Ai no Poem tsuki Kotoba-seme Vol.3

Tiara 愛のポエム付き言葉攻めCD Vol. 3

Company: Lantis
Based on: Original
Released: 2009.05.27

The Ai no Poem tsuki Kotoba-seme series is pretty much what it says on the tin: A CD that 'attacks' you with words, which also has a poem about love included. And by attacking I mean aiming directly at your heart and making you go dokidoki in a lot of ways. Vol.3 is voiced by Hirakawa Daisuke.

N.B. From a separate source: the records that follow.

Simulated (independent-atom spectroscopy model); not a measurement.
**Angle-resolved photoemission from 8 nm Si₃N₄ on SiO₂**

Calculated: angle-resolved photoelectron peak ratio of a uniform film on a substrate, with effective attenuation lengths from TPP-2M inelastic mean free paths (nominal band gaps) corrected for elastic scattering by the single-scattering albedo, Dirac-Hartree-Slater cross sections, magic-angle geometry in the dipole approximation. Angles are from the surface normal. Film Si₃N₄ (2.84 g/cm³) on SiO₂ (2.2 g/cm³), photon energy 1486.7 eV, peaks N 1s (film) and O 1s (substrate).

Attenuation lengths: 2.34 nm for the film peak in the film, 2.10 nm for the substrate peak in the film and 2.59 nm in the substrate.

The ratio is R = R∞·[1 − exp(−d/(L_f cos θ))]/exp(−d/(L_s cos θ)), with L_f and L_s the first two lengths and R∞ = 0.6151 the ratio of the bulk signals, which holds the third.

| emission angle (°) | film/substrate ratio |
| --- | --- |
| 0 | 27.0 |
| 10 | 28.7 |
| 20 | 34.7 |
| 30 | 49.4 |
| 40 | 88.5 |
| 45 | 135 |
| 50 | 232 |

The story begins with with the heroine (you- the listener) entering a cafe. You were lost and entered the cafe to shelter from the rain, but purely by coincidence it happens to be run by a senpai who you know from the literary club at high school. While talking with him you suddenly confess that you always liked him, and he asks you whether you have a boyfriend now. You start crying because you were just dumped, and to cheer you up he reads you a story that you wrote for his farewell album at high school.

Which is where we switch to a different story: that of the 'kisoku tantei Cranberry no oshioki jikenbo". In other words "Aristocrat Detective Cranberry his Punishment Case Files". I tried my best not to laugh at the title but I failed. This title amuses me so much.

But back to the story. Detective Cranberry apprehends a girl who he thinks is the thief 'Kurogitsune' (the black fox), but it turns out she is just a normal girl. In fact, she was just on her way to his house because she was sent there by a family member to learn proper manners. Cranberry takes her home, apologising that they will be spending the night alone because he sent everyone away after receiving a note from Kurogitsune saying that she will steal one of his prized jewels.

Once in the house his politeness quickly turns into flirting, he even tells you that he is planning to take all night to make you fall for him. After you return from taking a bath and pour him some tea he turns his words into actions. He first orders you to lick his feet, but when you refuse because "you don't know how" he simply shows you how by doing it to you. He continues by saying that he is "not only good with his mouth", but it soon turns out that he only meant that he is good at dancing.

While dancing he confesses that while he said that he would make you fall for him, he has actually fallen for you and kisses you. Soon after however he collapses because you actually are Kurogitsune, and you drugged his tea.

When he wakes up he is bound in chains are you are whipping him. I seriously thought my fangirl heart would not be able to handle this part. Hirakawa-san playing a do-S character that was bound in chains and still unbelievably sexy. I... I can't....*cough* but back to the story. While chained he convinces you that he loves you, and asks you to release him so that you can marry. When you do this you are rewarded for this by being chained by him instead. And some very very nice kissing. And they lived happily ever after...?

Back in the cafe your senpai teases you when you say that the story you wrote wasn't that eroi. Then he accidentally makes you remember that you were dumped and you start crying again. Which is when he can't hold back anymore and kisses you, saying that he always liked you too. And so we get to hear some more lovely smooching and you live happily ever after as a happy couple (for real this time).

This CD caught me completely by surprise. Yes of course it is titled 'kotoba-seme' but I didn't think it would be this...this... sexy. In the cafe parts Hirakawa-san is voicing a super sweet senpai, while he uses a much lower voice as Cranberry. Their personalities are also the complete opposite. The senpai character is super sweet and almost hetare, while the other is a do-S aristocrat (and my preference is once again worrisome). And some of the things he says. You'd think I would be able to handle more after listening to certain other series, but this CD had me burying my head in my pillow to suppress all the giggles and fangirl screams.

I'm less positive about the poem. It sort of feels...random. Maybe if I try really hard I would be able to link it to the story in some way, but for now I am failing. Then again, I never have been good at understanding poems, so maybe I am the one at fault here.

For some reason I didn't really expect much of this CD but it proved me wrong in every way. I've listened to two of the other CDs in the series and I can say that this was by far the most effective one, although that might have something to do with my bias for Hirakawa-san.